This Solr tutorial explains the basics of Search and how to implement them using Apache Solr. The examples of this Solr tutorial are based on Solr 6.1.
By end of this Solr tutorial, you will be able to have a working Solr instance with a concrete example. You will have everything you need to get started and start exploring advanced features of Solr.
How Solr and Search work?
Solr is an open source solution for building Search Engines. Before talking about Solr, let’s first understand how search works.
Search is a process of retrieving, from a collection of documents, those that are relevant to a user’s information need.
A user can be asking for something that is available in a document, but in a different vocabulary. e.g.,
The implementation of this process requires a specification of an Information Retrieval model incorporating:
- indexing of the documents: The documents can be in several formats, can have several types of content, several vocabularies, etc. In order ro make them searchable, the documents need to be transformed in a format that can be “understood” by the machine. this process is called indexing or indexation.
- querying: the user information need can be expressed in different ways (keywords, navigation, image, etc.). In order to “understand” what the user needs, certain processing needs to be applied.
- matching between the document and the user query: a document containing the word “car” should match a query containing the word “auto”. This type of matching should be defined by the search engine.
- ranking of the selected result set: the returned result set can be very large, and hence difficult to parse by the user. A ranking function is needed in order to order the results set, and make the most relevant documents appear on top of the results.
The search process is described in the following illustration.
Apache Solr is a great solution to implement a Search Engine. In this Solr tutorial, you will learn how to process and index documents, how to formulate and interpret a user query, how to retrieve and rank documents.
To get started, please download the latest Solr release from the Apache download mirrors. Java 7 or greater is required. A JDK from Oracle is preferred since it is the best tested with Solr. On the download page under “Java SE Downloads”, select the latest “Java Platform (JDK)” and install it.
The examples presented in this Solr Tutorial are based on Solr 6.1.0. Once you uncompress the downloaded file, you’ll get a directory named solr-6.1.0, with the following structure:
Directory bin has the scripts that we will use to start and stop Solr.
Directory exampledocs contains the documents we want to index, as well as the script we will use to communicate with Solr.
To launch Solr, type on your terminal $bin/solr start
If everything goes well, you should have access to Solr Admin UI through the following URL: http://localhost:8983/solr. The Admin UI looks as follow:
So far, Solr is up and running. Solr is shipped with few working examples, but for this Solr tutorial, we are going to start from scratch and create a new example. First, let’s create a document collection called “cars”:
$bin/solr create -c cars
In Solr vocabulary, we call this document collection a “core”. It’s an instance where we can add documents and search them. We can have as many cores as we want.

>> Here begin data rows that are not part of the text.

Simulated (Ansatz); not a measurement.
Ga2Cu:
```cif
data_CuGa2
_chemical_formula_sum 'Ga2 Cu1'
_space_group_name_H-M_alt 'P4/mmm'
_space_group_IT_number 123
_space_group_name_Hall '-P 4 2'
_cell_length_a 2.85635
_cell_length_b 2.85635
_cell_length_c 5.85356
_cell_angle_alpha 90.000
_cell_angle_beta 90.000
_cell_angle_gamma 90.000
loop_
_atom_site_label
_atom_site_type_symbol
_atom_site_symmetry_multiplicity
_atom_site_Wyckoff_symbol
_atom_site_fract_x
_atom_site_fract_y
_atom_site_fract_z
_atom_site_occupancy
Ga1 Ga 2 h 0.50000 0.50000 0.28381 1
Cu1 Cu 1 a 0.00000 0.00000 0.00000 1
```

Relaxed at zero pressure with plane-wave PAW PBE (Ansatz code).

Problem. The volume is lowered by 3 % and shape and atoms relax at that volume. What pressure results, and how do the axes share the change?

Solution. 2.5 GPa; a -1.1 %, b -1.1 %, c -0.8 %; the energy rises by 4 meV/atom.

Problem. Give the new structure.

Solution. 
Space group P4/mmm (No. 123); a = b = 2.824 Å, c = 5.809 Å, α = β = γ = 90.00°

You can also create a Solr core through the Admin UI under section Core Admin in the menu on your left-hand side.
If everything goes well, your core is now created and stored under solr-6.1.0/server/solr/cars.
You can access to the core “cars” though the Admin UI under the top-down menu Core Selector.
If you want to stop Solr for whatever reason, here’s the syntax: $bin/solr stop -all
Solr is very easy to configure. It can be done through the Admin UI or directly through files. The most important files to know are the indexing schema file (managed-schema) and the Solr configuration file (solrconfig.xml). Both of them are located under server/solr/cars/conf/
The schema file is accessible under section Schema in the Admin UI. Under section Files, you can access to the Solr configuration file, as well as other relevant files for the configuration.
Solr Indexing Schema
This file is used to tell Solr how to index the documents that we want to make available for search. It’s a powerful way to make sure that Solr is indexing your content in the right way. This file contains the document fields definition and the types of these fields.
The schema contains also the field “id”, which is the unique key for each document. The “id” field is already pre-defined in every schema (<uniqueKey>id</uniqueKey>).
What’s interesting about Solr is that you can define your own types to tell Solr how the fields should be processed and indexed.
Solr support two types of fields: dynamic fields and “static” field.
There are a number of options for defining new fields:
- Edit the schema file to define the fields. This can be done through the Admin UI or by editing the file directly.
- Use the Schema API to define new fields.
- Use dynamicFields, a form of convention-over-configuration that maps field names to field types based on patterns in the field name. For example, every field ending in “_i” is taken to be an integer.
- Use “schemaless” mode, where field types are auto-detected (guessed) based on the first value seen for that field
Dynamic fields includes the essential benefits of schemaless – namely the ability to add new fields on the fly without having to pre-define them.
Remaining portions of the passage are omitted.